All it took was a new formula for crunching data from satellites and ground-based instruments to dramatically reduce the amount of computing power needed to achieve highly-precise GPS tracking, according to a Feb. 10 press release from the University of California, Riverside. Such technology could mean easy tracking of autonomous vehicles within lanes, for instance.
“To fulfill both the automation and safety needs of driverless cars, some applications need to know not only which lane a car is in, but also where it is in that lane — and need to know it continuously at high rates and high bandwidth for the duration of the trip,” UCR Chair of Electrical and Computer Engineering Jay Farrell said in the statement.
A necessary component of self-driving vehicles — especially those designed to drive without any human inside, such as Google’s patented autonomous delivery trucks — is the ability of vehicles to navigate along a pre-planned route. That means using a location tracking system such as GPS.
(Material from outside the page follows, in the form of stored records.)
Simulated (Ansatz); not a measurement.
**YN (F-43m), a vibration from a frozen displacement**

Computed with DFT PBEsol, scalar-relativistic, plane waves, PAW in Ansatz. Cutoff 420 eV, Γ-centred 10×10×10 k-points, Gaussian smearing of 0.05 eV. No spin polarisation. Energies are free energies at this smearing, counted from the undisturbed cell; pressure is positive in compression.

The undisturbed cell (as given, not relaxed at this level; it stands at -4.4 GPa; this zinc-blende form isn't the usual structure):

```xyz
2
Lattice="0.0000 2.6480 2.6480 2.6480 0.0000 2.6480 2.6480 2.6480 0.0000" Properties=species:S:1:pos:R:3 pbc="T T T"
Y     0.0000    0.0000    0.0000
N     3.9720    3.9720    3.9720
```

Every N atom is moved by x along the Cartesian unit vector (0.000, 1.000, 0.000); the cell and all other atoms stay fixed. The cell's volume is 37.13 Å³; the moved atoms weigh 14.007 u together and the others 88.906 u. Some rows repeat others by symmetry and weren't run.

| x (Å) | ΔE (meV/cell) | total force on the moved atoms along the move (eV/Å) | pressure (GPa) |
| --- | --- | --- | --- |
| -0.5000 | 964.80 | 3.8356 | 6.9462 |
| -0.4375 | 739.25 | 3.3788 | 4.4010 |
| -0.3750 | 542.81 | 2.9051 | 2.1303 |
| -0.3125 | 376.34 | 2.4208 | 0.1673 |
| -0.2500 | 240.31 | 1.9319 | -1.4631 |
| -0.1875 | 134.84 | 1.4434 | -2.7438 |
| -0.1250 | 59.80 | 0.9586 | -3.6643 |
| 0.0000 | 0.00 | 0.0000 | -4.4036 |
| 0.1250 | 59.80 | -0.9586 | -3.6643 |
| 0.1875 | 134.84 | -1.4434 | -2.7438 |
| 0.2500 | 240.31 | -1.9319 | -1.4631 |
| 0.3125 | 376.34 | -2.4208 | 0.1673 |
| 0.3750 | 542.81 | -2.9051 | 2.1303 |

Currently standard GPS is only accurate to within 10 meters of an object’s actual location, and advanced GPS is accurate up to a meter. By connecting satellites with ground-based devices such as an intertial measurement unit in a car, and using Farrell’s method for calculating position based on that data, he said GPS can become much more accurate without requiring a huge investment in computation.
The potential applications extend outside autonomous vehicles, he said in the statement. Precision location tracking could improve navigation for aircraft and sea vessels, smart phones and wearable technology — all without requiring cost increases.
Farrell and a team of researchers have published their methods in the journal “Transactions on Control Systems Technology” and are applying for a patent for the idea.